"We tested a lot of different screens and we found this was the smallest screen we could have that still had a usable QWERTY keyboard," the CTO expounded. "More than just an extension of the phone, we had to be able to enter data into it, and anything smaller than 2.4 inches was too small when we would press more than two or three buttons."
Meanwhile, Wilkins said Neptune was able to put Android on a smartwatch-sized screen simply because the 320 x 240 resolution was already supported by the OS.
"Obviously we made a lot of UI tweaks to make it work smoothly and comfortably on a smaller screen," he said. "But there's actually a lot of older Android phones that have the same resolution as us, so there was very little modification besides making it more usable and changing the size of the buttons."
Over our video call, Wilkins demonstrated how Pine could upload Facebook, check email, play a game of Angry Birds Rio and switch between apps almost seamlessly.
"It can completely replace your phone, but we know people aren't ready to give up their phones yet so we have a really good tethering app, so [Pine] will also work as a tethered device for your notifications, text messages, email, and you can answer calls from it.
"We want people to get the device without having to choose between this or their iPhone, and adopt it to fit in whatever equipment setup they have already."
Pine, by the way, offers tethering for both iOS and Android.
Complications and future advancements
The Pine smartwatch could be revolutionary but it's not without drawbacks. One very important point to note is it only supports up to 3G speeds. Wilkins explained the speed ceiling is really due to a limitation of components.

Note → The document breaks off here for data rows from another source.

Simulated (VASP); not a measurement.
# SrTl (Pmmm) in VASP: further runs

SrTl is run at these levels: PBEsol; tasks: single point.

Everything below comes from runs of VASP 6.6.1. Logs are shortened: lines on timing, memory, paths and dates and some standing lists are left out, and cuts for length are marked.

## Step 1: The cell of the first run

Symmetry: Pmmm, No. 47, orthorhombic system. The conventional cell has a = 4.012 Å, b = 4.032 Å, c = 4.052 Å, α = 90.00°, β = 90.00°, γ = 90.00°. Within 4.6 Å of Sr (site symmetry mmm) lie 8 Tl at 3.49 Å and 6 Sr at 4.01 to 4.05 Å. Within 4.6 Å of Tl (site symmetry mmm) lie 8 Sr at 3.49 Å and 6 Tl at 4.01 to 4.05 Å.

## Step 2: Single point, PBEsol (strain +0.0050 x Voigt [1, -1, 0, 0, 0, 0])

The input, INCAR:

"The reason we don't have 4G was when we were looking at antenna considerations, the 4G space requirements were a little out of our range," he said. "It would have just made it too big and we're pushing the limits on this at the moment to fit 3G GSM and enough space that the antenna and board don't interfere with each other."
"We're about at the size limit and still we've had to overcome a lot of technical barriers to have it working smoothly and pass FCC regulations so you don't have to worry about dropped calls or any antenna inefficiencies."
Moving forward, the Neptune team is still tweaking Pine to reduce the size and refine the user experience. On top of this, they hope to improve the battery life from eight hours of talk time and 120 hours on standby. That said, Wilkins also sees a lot of emerging technologies on the horizon for the next generation Pine device.
"There's a few new technologies we're looking at like flexible OLED and things like this that are just coming into production. Obviously a bunch of different low-energy technologies let us extend our battery life and there's a lot of other cool technology we're looking at for next-gen."
The roadmap to reality
The Pine smartwatch has already garnered enough support on Kickstarter to raise well over its initial $100,000 CAD goal. Combine that with the 2,007 backers, 1,839 of which have actually pre-ordered a Pine, and it seems like the smartwatch stands a good chance of making it out the door.
By January, Neptune expects to produce at least 2,500 Pine units to be shipped throughout the US and Canada, plus international orders sent worldwide for an additional $15 (about £9/AU$15). However, Neptune stated that Pine has only met regulatory requirements for Canada, the United States, China, India, and the European Union.
The Neptune Pine smartwatch is up for pre-orders starting at $215 (about £131/AU$237) for the 16GB model and $262 (about £159/AU$289) with double the storage. When the Pine comes to its full retail launch in 2014, it will be available starting at $314 (about £192/AU$347).
While even the most popular Kickstarter campaigns have fizzled before their products make it to backers, Wilkins said he is 100% confident that Neptune will be ship Pine by the end of next month.
"We're most of the way through tooling and setting up our assembly line. It's really just getting the funds for the materials, but we have working devices and overcome all the major technical challenges to it."